From many voices, one
In the aerospace sector, the Pacific Northwest's cup runneth over with worthy intentions and a germinating mass of supporting organizations. In Washington, nerve center of the world's aerospace industry, 70 aerospace organizations claw and cajole toward a shared end, a robust business climate for airplane companies (one Chicago-based behemoth, in particular) and their various suppliers and subsidiaries.
Given the burgeoning number of cooks and cheerleaders, however, why does Washington still lack a statewide aerospace strategy?
In Sunday's Herald, Michelle Dunlop navigates the tangle of organizations, trying to divine what works and what efforts are de facto redundant. The latest manifestation of aerospace boosterism (and hopefully strategizing) is the Governor's Aerospace Office led by Alex Pietsch. Pietsch, who also runs the Washington Aerospace Partnership (not to be confused with the Washington Aerospace Council) recognizes a central truth, that the best way to enhance competitiveness is to work in common cause. In practice that means tearing down organizational silos, planning long-term and, yes, consolidating.
On Monday, Herald readers learned of yet another regional initiative, Snohomish County Aerospace in Action, a project of the Economic Alliance of Snohomish County. They join the Aerospace Futures Alliance, the Pacific Northwest Aerospace Alliance, Air Washington, the Center for Excellence for Aerospace and Advanced Materials Manufacturing, the King County Aerospace Alliance, and dozens of other like-minded groups. The acronym soup and near-identical titles echo a scene from Monty Python's movie, "Life of Brian." Are you with the Judean People's Front or the People's Front of Judea?
Duplication is generally innocuous but inefficient. "Look, we're doing something," we can say. "We've established a task force that meets quarterly and integrates various stakeholders." The private sector understands that a natural evolution will take place as multiple organizations fall away. The public sector, and the systemic tendency of quasi-governmental organizations to stay put once they're rooted in, demands farsighted leadership. That is why the onus is on Piersch and Gov. Gregoire to get beyond the task-force crutch and deliver.

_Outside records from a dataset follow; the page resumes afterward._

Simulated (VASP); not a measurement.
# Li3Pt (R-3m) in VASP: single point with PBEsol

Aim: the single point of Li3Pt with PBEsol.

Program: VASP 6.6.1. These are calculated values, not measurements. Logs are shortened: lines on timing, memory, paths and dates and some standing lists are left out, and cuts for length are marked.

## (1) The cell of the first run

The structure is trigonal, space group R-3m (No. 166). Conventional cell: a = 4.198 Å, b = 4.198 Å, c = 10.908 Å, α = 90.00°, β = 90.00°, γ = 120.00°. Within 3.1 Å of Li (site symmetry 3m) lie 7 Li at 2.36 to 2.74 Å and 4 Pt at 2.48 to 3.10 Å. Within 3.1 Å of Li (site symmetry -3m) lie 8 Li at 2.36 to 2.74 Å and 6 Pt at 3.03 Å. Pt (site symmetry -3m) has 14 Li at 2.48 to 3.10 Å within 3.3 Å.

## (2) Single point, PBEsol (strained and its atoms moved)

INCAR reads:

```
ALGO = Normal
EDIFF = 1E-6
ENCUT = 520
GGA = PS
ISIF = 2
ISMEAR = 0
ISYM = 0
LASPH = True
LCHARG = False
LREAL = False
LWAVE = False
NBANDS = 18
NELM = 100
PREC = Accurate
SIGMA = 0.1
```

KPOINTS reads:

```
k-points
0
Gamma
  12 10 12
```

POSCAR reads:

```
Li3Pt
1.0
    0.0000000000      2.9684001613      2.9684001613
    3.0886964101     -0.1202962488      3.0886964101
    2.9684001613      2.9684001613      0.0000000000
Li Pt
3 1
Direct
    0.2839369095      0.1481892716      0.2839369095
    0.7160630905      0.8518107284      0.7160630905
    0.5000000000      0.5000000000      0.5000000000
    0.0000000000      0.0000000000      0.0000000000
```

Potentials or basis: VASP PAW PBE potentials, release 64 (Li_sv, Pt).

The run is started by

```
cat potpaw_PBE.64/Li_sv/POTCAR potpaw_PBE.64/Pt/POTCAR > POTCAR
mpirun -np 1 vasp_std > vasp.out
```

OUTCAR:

The increasing volume of aerospace initiatives presents a means-ends' question. If these groups -- even those with overlapping tactics and board members -- bolster the state's business climate, then the issue becomes moot. (As one insider noted, a surplus of rah-rah groups is a high-quality problem to have.) Booster efforts are often episodic, tracking with the latest must-get-it fire alarm, such as the successful push to land the 737 MAX. The upwelling of support, however ad hoc, is a windfall for the region and companies such as Boeing.
The mandate is clear. All of these organizations, whether they consolidate or not, must work in concert to nail down a statewide aerospace strategy, and prove Mae West true. As West said, "Too much of a good thing can be wonderful."